Today I’m sharing how I’ve used the free app Popplet Lite in my classroom.
Popplet allows students to map out their thinking and create visual graphic organizers. I’ve used it across multiple subject areas and grade levels. It’s so user-friendly that even a kindergartener could use it with minimal assistance.
In reading, we’ve used Popplet for various skills such as sequencing, retelling, story elements, cause/effect, and vocabulary. In the picture below, my second graders are creating Popplets to retell the main events in their stories. They took pictures of pages in their books using their iPad cameras and then wrote short blurbs underneath each picture.
Here’s an example of a vocabulary map my students created using Popplet. They would find a picture of their vocabulary words either from a book or the internet and insert it along with the definition, part of speech, and the word used in a sentence.
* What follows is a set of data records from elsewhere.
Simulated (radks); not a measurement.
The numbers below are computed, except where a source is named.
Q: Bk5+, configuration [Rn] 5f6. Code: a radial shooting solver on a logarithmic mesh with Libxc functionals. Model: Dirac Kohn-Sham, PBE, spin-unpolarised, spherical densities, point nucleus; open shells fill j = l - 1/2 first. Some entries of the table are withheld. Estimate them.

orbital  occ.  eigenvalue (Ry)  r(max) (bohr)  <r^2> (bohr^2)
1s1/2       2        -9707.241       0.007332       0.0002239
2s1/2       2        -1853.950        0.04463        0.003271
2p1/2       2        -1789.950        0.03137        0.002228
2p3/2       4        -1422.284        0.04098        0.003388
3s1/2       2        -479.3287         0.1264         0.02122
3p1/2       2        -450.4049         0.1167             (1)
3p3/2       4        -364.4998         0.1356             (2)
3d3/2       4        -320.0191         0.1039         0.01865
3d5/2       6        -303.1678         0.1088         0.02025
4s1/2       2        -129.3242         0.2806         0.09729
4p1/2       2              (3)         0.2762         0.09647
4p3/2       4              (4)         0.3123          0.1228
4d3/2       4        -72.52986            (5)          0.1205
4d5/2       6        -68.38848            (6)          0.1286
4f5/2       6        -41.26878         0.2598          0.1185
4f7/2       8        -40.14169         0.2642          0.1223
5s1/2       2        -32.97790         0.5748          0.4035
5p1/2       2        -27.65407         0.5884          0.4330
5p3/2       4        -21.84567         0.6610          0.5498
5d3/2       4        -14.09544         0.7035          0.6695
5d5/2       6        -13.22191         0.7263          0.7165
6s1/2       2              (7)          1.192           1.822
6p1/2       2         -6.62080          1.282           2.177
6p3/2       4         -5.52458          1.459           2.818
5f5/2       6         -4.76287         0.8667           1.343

Popplet can be very helpful with brainstorming or prewriting activities. Here’s an example of how we used Popplet to describe a special object from home before writing about it.
Popplet can also be used to help visualize tricky math concepts. Below, you can see how my students created a Popplet to represent a number in standard, expanded, and word form as well as with base 10 blocks.
The free version of Popplet only lets you create one Popplet at a time, which was always fine for us since I would have my students save their Popplets to their camera roll to send to me.